So, we’re only watching this movie because of Bullock, right? Even though it garnered a Best Picture nom, too, most likely because of the category expansion. Well, OK, she’s fine, I guess; her character is revolting—introduced with orange skin, white clothes (she’s white!), styled hair, shouting into a cellphone like a jerk—but she does a satisfactory job of highlighting her character’s…saintliness? Near the end, she asks her husband (Tim McGraw) if she’s a good person; it’s a perfect opportunity to acknowledge the ambivalence many members of the audience must be feeling up to this point, but Hancock uses it instead as a moment for McGraw—playing a fast food magnate, complicit in the obesity that affects Oher, never acknowledged, whatever—to tell her how wonderful she is. As though she only asked the question to get attention. The Blind Side’s biggest problem is its total lack of complexity (or, uh, conflict)—which, as I understand it, is its most notable point of departure from its Michael Lewis source material. Watching all 125 minutes of this shit is a chore.

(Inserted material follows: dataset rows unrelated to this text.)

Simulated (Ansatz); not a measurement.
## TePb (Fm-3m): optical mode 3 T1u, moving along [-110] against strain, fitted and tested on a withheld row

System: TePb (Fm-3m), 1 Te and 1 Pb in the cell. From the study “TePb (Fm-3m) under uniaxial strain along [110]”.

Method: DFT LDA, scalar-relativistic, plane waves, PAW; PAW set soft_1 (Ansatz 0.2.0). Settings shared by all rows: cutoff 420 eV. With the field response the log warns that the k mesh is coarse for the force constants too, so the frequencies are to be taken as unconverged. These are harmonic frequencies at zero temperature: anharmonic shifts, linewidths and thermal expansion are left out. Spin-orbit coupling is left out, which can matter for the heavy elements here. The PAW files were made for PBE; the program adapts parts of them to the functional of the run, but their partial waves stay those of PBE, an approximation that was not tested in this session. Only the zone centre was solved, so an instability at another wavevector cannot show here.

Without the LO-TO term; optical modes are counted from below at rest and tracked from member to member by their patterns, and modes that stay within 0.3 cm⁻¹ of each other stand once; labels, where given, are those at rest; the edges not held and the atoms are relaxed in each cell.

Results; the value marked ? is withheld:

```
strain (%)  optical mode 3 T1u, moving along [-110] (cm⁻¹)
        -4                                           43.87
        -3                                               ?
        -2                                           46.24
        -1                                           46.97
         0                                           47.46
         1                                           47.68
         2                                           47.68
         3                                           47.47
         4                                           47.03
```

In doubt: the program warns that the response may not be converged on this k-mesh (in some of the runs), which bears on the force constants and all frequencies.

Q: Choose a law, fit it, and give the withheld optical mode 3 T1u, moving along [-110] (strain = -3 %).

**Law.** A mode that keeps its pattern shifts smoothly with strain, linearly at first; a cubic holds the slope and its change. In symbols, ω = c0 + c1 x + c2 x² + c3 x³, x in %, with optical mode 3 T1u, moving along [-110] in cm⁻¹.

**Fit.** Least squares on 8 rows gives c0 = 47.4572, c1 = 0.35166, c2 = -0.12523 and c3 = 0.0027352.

Or, no, The Blind Side’s biggest problem is its goddam racism. Leigh Anne, of course, defends Michael against the most overt and odious attacks: the white player on an opposing team who kicks Michael in the head and mutters epithets, the white country club ladies who compare him to King Kong and express concern that Michael, a “big black man,” poses a “threat” to the family’s white, teenage daughter. But the movie Leigh Ann inhabits is just as racist as any of those white ladies: in its portrayal of the black man as Magical Negro (“you’re changing [Michael’s] life,” one of Bullock’s friends tells her; “no,” she responds, “he’s changing mine”), a dolt who scored huge on “protective instincts” (who tests for that?) who can only understand football in terms of protecting his white family from other black people. How about those other black people, Ben? The oversexed gangstas—who would be a threat to white women like Sandy if she weren’t packin’ a gun (and an N.R.A. membership) of her own—who deliver lines like, “I will bust a cap in yo’ fat black ass”; and the black woman “on the crack pipe” who fucks so much she loses track of her lovers. Well, I guess that’s just what black people are like. Thank goodness (er, The Christian God) for sports, right Ben? Because how else would white people be able to help black people help themselves?

BEN:
Well sir, though I take it that you enjoyed this bloated rags-to-riches/coming-of-age/inspirational teacher/family dramedy/sports movie hybrid just about as little as I did, you sound much more offended. Part of the reason for this, I suspect, has to do with how thoroughly unambitious, inconsequential and unpretentious this film is. As opposed to something like Precious or, to dip way back into the Sutton-Stewart archives, Bruno, which self-consciously provokes viewers by assaulting us with more or less shocking Social Issues that are so belabored and over-determined as to be (nearly) unassailable, The Blind Side goes about its racist stereotyping and Republican-redeeming so clumsily and earnestly—in the light of day rather than in the murk of art-house allegory, as it were—that I almost feel bad criticizing it. What’s the point of attacking a film that seems so clueless about and content with its myopic worldview? I’d like to think that part of the point is that Best Picture nominees have to answer to some higher standards, but given the typically disappointing nominees this year that’s clearly not the case. Rather, maybe it’s precisely because proud Texan John Lee Hancock is something of an expert at packaging terrifyingly regressive politics into seemingly innocuous Americana—his previous films include mid-life crisis baseball inspirational The Rookie and call-to-arms origin myth The Alamo—that it’s worth cutting through The Blind Side’s thin, poorly rendered surface to expose the rot beneath.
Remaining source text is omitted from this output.